My trade publication’s indirect focus on wellness doesn’t encourage readers to obsess about weight and appearance like many consumer publications do. That type of media promotes a dangerous diet culture that can do more harm than good. Don’t get me wrong; I’ve tried my share of crazy diets.
But by focusing on eating more color, like one of my favorite social media hashtags, #eattherainbow, suggests, we can improve our health beyond the cosmetic. It’s common knowledge that eating more produce prevents and alleviates illness, extends life and improves the quality of that life.
Plus, fresh fruits and vegetables really pop on Instagram. (Yes, I’m one of those people.)
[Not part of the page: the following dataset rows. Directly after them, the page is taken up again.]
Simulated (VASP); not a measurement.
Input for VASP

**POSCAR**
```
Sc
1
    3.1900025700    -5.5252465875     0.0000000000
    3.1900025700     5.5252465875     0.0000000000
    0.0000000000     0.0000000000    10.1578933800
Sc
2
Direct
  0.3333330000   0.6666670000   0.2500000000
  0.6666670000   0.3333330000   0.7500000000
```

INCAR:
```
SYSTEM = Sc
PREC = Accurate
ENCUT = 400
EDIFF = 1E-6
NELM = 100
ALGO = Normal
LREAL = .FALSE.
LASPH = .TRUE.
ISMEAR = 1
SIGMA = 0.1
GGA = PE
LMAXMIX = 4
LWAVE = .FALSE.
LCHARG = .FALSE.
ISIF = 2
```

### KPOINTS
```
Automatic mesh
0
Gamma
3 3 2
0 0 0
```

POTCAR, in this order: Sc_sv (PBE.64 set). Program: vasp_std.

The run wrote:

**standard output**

I feel good about sharing how industry leaders like Wieloch conjure creative marketing campaigns geared toward children. Her Halloween rebranding of fresh produce was delightful.
Plums were Clown Noses. Purple potatoes were Spider Bodies. Blueberries were Witch Warts. My favorite? Chocolate-flavored dates were Monster Poo. That one didn’t fly, for obvious reasons, but it still tickles the kid in me.
Also, we can help the fresh produce industry succeed by engaging and informing our readership on what’s happening with fresh fruits and vegetables from the point of harvest to the point it lands on shelves and menus.
The end result of success? More consumption of produce, which means a healthier population.